I’m attempting to do a site specific search of the domain: fujiweekly.com by using the following searches, set to Deep, Deeper, and Deepest Web in DEVONagent Pro v3.11.6:
site:https://fujixweekly.com (“X-Trans V” OR “X-Trans IV” OR X-T5 OR X100V) AND (“Film Simulation*” NEAR/5 Astia).
site:https://fujixweekly.com/ (“X-Trans V” OR “X-Trans IV” OR X-T5 OR X100V) AND (“Film Simulation*” NEAR/5 Astia)
site:https://fujixweekly.com/* (“X-Trans V” OR “X-Trans IV” OR X-T5 OR X100V) AND (“Film Simulation*” NEAR/5 Astia)
I’m getting very limited results, in this instance 2 hits, though I know for a fact that there are more.
This page, and many like it contains the terms that I’m searching for, yet it does not appear in my results.
It appears that DA isn’t able to traverse the whole site, though I have enabled “Ignore instructions for robots” in preferences.

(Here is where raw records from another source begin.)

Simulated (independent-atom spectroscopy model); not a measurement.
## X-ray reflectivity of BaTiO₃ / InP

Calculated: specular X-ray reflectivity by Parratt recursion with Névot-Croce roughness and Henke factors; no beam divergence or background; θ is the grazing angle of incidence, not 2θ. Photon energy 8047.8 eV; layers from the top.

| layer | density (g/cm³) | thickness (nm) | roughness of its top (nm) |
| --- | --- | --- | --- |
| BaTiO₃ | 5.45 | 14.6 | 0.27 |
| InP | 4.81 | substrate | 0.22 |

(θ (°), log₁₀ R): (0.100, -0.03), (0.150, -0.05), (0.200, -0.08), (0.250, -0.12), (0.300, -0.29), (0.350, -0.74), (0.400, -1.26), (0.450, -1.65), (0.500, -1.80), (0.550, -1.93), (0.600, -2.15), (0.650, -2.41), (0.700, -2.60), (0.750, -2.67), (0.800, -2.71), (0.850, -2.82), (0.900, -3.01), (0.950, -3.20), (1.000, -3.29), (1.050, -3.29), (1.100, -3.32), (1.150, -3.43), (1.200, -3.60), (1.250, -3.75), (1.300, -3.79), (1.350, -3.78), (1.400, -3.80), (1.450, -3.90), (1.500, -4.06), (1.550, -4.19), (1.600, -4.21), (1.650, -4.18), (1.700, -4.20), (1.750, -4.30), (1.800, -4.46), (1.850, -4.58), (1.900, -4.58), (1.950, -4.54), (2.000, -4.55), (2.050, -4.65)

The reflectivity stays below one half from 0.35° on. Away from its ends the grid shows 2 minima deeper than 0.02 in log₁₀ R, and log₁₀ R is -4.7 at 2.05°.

I’d welcome suggestions and feedback.
That’s not how these search sets work, see e.g. their description:
Following of links is neither unlimited (maximum level is 5) nor do these sets use all links by default. Instead only “promising” links are followed to reduce the traffic. For more details see Help > Documentation > Search Sets
Please excuse my ignorance. I’ve created my first Search Set, and when I start it, I’m getting unexpected results. Though I’ve specified the exact website that I want crawled, it’s not crawling that site. Also, though I chose Crawl (and not Search) under Sites, the Search doesn’t run unless I choose a plugin. This confuses me, as I thought that Crawling didn’t require a plugin. Perhaps I’ve completely misunderstood something.
Chosen Search Set:
Search Set’s URL for crawling:
Results from crawl:
The URLs in the Sites tab are just starting points for the search but the search is not restricted to the same site. Which and how many links will be followed is defined by the settings in the General tab.
Chris, sorry but I’m incredibly confused.
Here are my settings for the General tab.
And here are my settings for the Sites tab, which I’ve set to Crawl
If I just run this search, as is, with no plugin checked, then nothing at all happens. No searching/crawling is taking place.
However, if I add a plugin, then searching occurs. But, I didn’t think that I needed to add a plugin to be able to crawl a site.
If I want to limit the crawl to only one site, the one listed on the sites tab, how do I go about doing that?
Your URL in the screen capture is incorrect. You entered
Oh my! How did I miss that “x”!? Time for some new glasses!
The crawl now appears to be working as I expected. Thanks!
However, any idea why I’d be getting these hits, if I’m only specified fujixweekly.com?
Export, ZIP, and post your search set. Thanks!
Also, is there any way to exclude certain content? For instance, I’m now getting “hits” for links that are at the bottom of the page, that aren’t germane to the content in the page.
I just came across this discussion today, so if you’re still working on this…
The “exclude” feature in the “advanced” tab of a search set’s configuration looks helpful. Quoting the documentation,
The Exclude Domains and Exclude Links fields allow you to explicitly exclude domains and links from being used or followed when you use this search set. Add the domains or links that you want to be excluded into the text fields. You can use asterisk (*) wildcards to include e.g. all subdomains or partial links.
As soon as you can find a string that sets those links apart from “real” ones, you should be good to go.